There’s a famous Sherlock Holmes story whose resolution depends on Holmes recognizing that a dog not barking in the night during a break-in was a critical piece of information. Because the dog must’ve known the attacker.
I could’ve used Sherlock the last few days dealing with one of the most subtle — but still simple to solve — bugs I’ve encountered in a long time.
Here’s the context. I’d written my first WinUI 3 app. This is Microsoft’s latest framework — at v1 but still under intense development — for writing Windows desktop apps. It’s the successor to Windows Forms, WPF and UWP. So a good thing to learn :).
The app ran flawlessly inside the Visual Studio 2022 debugger. It also ran flawlessly after I published it as an MSIX package and installed it on my development machine.

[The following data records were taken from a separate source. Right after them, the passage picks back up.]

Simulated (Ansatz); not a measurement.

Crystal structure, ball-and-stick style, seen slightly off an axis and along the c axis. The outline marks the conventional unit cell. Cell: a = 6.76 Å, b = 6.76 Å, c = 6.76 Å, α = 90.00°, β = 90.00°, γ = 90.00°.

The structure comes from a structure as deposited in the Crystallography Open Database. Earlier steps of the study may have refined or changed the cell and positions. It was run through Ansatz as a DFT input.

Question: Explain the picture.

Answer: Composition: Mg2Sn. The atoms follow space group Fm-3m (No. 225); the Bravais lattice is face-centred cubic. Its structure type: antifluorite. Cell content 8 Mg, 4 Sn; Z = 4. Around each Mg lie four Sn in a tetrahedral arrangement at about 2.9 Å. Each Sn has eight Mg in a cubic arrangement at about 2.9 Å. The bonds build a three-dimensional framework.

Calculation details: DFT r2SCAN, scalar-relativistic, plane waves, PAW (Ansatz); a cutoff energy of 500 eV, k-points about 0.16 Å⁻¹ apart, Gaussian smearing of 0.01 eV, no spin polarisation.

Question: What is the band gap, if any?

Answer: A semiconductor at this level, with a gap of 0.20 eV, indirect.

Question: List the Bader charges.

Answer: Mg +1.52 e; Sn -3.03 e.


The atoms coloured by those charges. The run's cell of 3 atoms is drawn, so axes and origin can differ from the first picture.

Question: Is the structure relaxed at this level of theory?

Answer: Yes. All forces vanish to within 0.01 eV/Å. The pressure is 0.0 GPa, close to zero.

And it failed, silently and almost instantly on the two test Windows machines I installed it on. It wasn’t an installation problem — it successfully installed. But run? Almost nada. Worse yet, the log file contained only a single entry, from the initialization phase when the dependency injection framework was initializing.
The Windows event log wasn’t of any use. Yes, it recorded the failure. But the details were ambiguous and, in the end, misleading (which, as it turns out, is pretty common in the situation I was in).
So how do you debug something on a machine that doesn’t have a debugger installed?
Well, you could install Visual Studio. But that’s a PITA and, more importantly, it creates a complex environment that isn’t going to be duplicated on most client machines. Who wants to tell people “install my cool app, but first install 20 GB of stuff so it will work”? Not me.
There are other debuggers you can install, though, which are much simpler. I used WinDbg (preview edition). It lets you run both executables and MSIX install packages. Unfortunately, while it worked, the exceptions it caught were impossible for me to interpret. I’m not dissing the software — it’s valuable for gathering information under difficult circumstances. But the result is really raw…which may mean something to a more skilled programmer. But not to me.
I also tried running ProcMan. It, too, identified issues. But in addition to also being pretty raw information, the volume of actions it logged (basically every DLL that got opened by the app every time it accessed them) was overwhelming. So no joy there, either.
It was time for desperate measures.
So I started by commenting out code lines, one by one. Compile. Package. Sign package. Install on test machine. See what happens. Repeat. Not an efficient way to debug. But it let me make progress.
I discovered that, for some reason, calls to my logging subsystem (which is based on Serilog, a great library) were causing crashes. It wasn’t clear that was the ultimate root cause. But it led me to remove logging calls, allowing me to move forward. In retrospect that should’ve been a huge tell…but that was the dog in the night: the fact “turning off” the logging system should’ve told me the problem, or at least a problem, was in the logging subsystem itself.
I knew my app was able to access the local file system. So in desperation I wrote a simple logger — basically something that just appended whatever you gave it to a file in the app’s local storage area — and duplicated all those logging calls I’d commented out. Which eventually led me to the exception that was causing the crash. Which I finally realized was being thrown by a utility function used by the logging subsystem.
Once I figured out where the exception was occurring recognizing the mistake took about two seconds. My logging subsystem includes information about the exact object type, source code file and source code line number where the log event is recorded. That’s very helpful during development (and is why I chose to extend Serilog, to provide all that)…but the source code paths get really long. So I wrote a utility function to trim the absolute path back to being a path relative to the project directory.
It works great on my development machine, either within Visual Studio or when the app is running standalone. But it can’t possibly work on any machine which doesn’t have my source code tree installed. Which, of course, no production machine will.
The fix was simple: wrap the trimmer in a try/catch block, return a default value if you’re not on my development machine, and voila1! Problem solved!
Too bad about the 2+ days of development time I won’t get back, though :).
I’ll probably look for a way to simply tell if I’m in a production environment. But for now things work. ↩